On Saturday, April 5, 2014 5:52:42 PM UTC-4, wrote:
On Sat, 05 Apr 2014 12:56:42 -0400, wrote:



On Sat, 5 Apr 2014 08:48:16 -0700 (PDT), trader_4


wrote:




Another really dumb thing that's going on, at least with HP,


is that when you use the recovery disks, you wind up wiping


out the entire drive and any and all partitions. You would think


they would give you the option of doing a recovery to just the


main system partition and optionally leave any other partitions


alone. That way if the system is getting screwed up, but it's


still running, you could copy stuff you want to save to the other


partition, then do the recovery. Even worse, it's not clear which


way it actually works. I saw threads where people got conflicting


answers from HP. Some were being told that you could leave existing


partitions on there and they would be OK. I had to do this a few months


ago and found out that it does indeed delete all partitions, but I


was prepared for it. Other than that, it worked really well. Had it


restored in less than a half hour.




I would not have a PC with just one drive in it. The idea is you have


a fairly small C: drive with nothing but software on it and ALL of


your work space, data files or whatever is on the D: drive. You can


simply copy that drive to your backup and restore it with drag and


drop. Then you image your C: to back that up after you have changed


all of your program destination directories.. Even if you did use the


restore disks, you still have not lost any data.
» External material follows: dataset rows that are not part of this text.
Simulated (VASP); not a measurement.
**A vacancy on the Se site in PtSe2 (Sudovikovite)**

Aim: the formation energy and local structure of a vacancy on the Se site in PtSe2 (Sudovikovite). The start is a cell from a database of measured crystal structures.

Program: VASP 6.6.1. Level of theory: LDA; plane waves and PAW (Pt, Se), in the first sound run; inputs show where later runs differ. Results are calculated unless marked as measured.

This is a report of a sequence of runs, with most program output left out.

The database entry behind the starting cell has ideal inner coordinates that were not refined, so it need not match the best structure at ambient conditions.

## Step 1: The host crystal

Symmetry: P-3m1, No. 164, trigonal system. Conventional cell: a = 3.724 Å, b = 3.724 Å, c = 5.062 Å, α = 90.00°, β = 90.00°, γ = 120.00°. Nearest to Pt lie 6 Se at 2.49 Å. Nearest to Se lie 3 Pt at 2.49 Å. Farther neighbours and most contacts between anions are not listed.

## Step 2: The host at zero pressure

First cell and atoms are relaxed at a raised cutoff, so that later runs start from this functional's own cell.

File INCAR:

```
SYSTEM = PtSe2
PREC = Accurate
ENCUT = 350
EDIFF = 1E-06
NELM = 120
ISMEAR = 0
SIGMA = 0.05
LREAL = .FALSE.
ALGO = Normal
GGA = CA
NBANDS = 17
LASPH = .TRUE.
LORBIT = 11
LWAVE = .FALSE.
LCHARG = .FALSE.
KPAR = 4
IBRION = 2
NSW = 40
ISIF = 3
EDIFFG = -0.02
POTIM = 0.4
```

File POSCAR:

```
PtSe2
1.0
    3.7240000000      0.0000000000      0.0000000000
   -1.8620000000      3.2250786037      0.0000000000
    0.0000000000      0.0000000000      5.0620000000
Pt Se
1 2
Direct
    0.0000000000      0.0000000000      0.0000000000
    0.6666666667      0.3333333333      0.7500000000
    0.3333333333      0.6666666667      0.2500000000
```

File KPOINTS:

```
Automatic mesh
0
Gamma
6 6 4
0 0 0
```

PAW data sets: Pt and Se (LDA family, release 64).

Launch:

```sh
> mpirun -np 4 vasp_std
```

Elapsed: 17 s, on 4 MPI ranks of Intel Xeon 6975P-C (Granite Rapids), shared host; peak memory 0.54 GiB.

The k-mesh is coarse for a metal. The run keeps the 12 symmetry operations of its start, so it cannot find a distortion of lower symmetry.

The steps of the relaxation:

The dumbest thing I have ever seem is people using "My Documents" for


anything. That is buried in windoze and the first thing you lose even


if you just delete the windows directory and just reinstall it.


"My Documents is NOT burried in the windows directory. Never has

been. It is in the "documents and settings" directory in Pre Win7, and

in the "users" directory in 7 and up.



If you use a "restore" disk, you use your documents if they are

anywhere on the "C" partition, or anywhere on the "C" drive if the

original install is a single operating partition.



I think you meant "lose your documents", not "use."
And as I previously pointed out, with HP at least, you'll lose
everything on the hard drive without regard to any partitions
if you do a restore. It puts the PC back to exactly the as-shipped
condition




If you use an "install" disk you can re-install without affecting the

data if you do a "repair install" with XP and previous. In "most"

cases the repair install won't even require re-installation of most

software.


Do most PC's even come with install disk anymore? Years ago they
did. The last two I bought only come with the OS and apps, eg MSFT Office,
installed and a restore image on a hard drive partition. Again, with
HP's that I have, if you use that restore image, it wipes out everything,
including any other partitions and puts the PC back to as-shipped.
They also tell you and remind you to make a set of restore DVDs, in
case the HD fails. That's all that you have, no Win7, MSFT Office
disks period.






If you do a "full install" it will overwrite anything in the boot

partition, but leave everything in an "extended partition" (such as a

"D" drive or data partition on a large single hard drive) untouched.



Probably so on some and I agree that's how I would design the
recovery software, but as noted at least HP doesn't work that way.